WASHINGTON, DC.- The National Museum of Women in the Arts presents R(ad)ical Love: Sister Mary Corita, featuring 65 never-before-exhibited serigraphs created between 1963 and 1967 by nun, artist and social activist Sister Mary Corita (later Corita Kent, 1918-1986). The ad-inspired, eye-popping prints demonstrate the bold graphic language she developed to communicate her vision of peace and love in the 1960s. On view March 9, 2012 through July 15, 2012.

The exhibition showcases Corita’s unique brand of pop art that synthesized the spiritual with the commonplace. Incorporating designs from print ads, street signs, billboards and product packaging, she adapted mainstream advertisements and transformed them into positive messages of love and social righteousness.

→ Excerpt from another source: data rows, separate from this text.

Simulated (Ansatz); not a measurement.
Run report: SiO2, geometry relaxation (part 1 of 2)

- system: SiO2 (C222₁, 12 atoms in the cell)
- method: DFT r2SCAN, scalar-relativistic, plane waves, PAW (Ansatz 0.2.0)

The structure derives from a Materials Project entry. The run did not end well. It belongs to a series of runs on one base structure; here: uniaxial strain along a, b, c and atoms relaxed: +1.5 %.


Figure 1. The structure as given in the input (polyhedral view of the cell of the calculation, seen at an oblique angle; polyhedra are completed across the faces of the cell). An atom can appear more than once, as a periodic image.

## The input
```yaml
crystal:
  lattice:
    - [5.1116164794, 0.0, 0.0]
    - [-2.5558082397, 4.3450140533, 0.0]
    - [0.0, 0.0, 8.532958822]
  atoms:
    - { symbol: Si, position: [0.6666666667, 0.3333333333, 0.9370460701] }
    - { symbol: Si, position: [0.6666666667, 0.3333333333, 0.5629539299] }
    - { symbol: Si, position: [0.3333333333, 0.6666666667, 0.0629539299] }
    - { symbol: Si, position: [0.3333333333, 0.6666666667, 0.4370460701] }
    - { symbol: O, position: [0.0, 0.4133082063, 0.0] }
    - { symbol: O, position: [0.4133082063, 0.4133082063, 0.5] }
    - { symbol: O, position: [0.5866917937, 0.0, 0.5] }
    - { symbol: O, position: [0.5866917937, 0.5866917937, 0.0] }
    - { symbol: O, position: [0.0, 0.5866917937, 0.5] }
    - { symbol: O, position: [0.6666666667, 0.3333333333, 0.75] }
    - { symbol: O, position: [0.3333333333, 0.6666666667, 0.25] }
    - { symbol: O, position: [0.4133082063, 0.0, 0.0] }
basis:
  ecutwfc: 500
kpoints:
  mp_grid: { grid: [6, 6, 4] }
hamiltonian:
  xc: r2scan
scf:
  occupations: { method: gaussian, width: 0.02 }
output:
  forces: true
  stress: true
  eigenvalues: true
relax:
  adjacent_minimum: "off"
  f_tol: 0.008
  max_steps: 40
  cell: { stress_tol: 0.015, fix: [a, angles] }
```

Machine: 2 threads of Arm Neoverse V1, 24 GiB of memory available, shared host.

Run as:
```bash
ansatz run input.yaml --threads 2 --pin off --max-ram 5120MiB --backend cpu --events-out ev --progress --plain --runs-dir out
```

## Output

Sister Mary Corita was professor of art at the Immaculate Heart College (IHC) in Los Angeles where she taught for more than 20 years and headed the art department for the last four. Since the 1950s, IHC was known for its progressive attitudes and innovative art department. The college’s liberal practices took on a new life in 1962 with the second Vatican’s call for renewal that sought to modernize religious teachings. This shift in the Church brought rise to the “modern nun,” exemplified by the life and work of Sister Mary Corita and her religious community.

Often in collaboration with her colleagues and students, Corita infused her works with universal themes of goodness. The prints exhibited reflect and respond to the cultural protests of the time and reveal her growing concern over racism, poverty, and the Vietnam War. An avid follower of pop culture, she layered her prints with song lyrics by John Lennon and Paul McCartney as well as poems and essays by Langston Hughes, Martin Luther King, Jr., Gertrude Stein, Walt Whitman, and others.

Corita witnessed the proliferation of commercial advertisements that blanketed Los Angeles in the 1960s. This phenomenon provided her with the materials and subjects needed to create her artwork. She approached new projects by retrieving words and/or images from commercial culture that took on greater meaning when put in another context. In a 1966 print, she features the text “Come Alive; Tomorrow, the stars.” Her slogan refers to the 1960s Pepsi Ad that encourages consumers to “Come Alive, You’re in the Pepsi Generation.” Unlike its commercial counterpart, Corita’s phrase suggests an infusion of the Holy Spirit or an awakening social consciousness.

Corita’s fascination with word play dominates the majority of her prints. In the 1964 print for eleanor the big “G” of the General Mills’ logo is enlarged. The print was titled after her student at IHC who helped her mix inks and clean silk screens. The ‘G’ in for eleanor does not stand for goodness as defined by tastiness and nutritional value, but a deeper, more essential goodness exhibited by her student. Through adapting recognizable text into profound sentiments about the human condition, her prints underscore the mutability of words in modern culture.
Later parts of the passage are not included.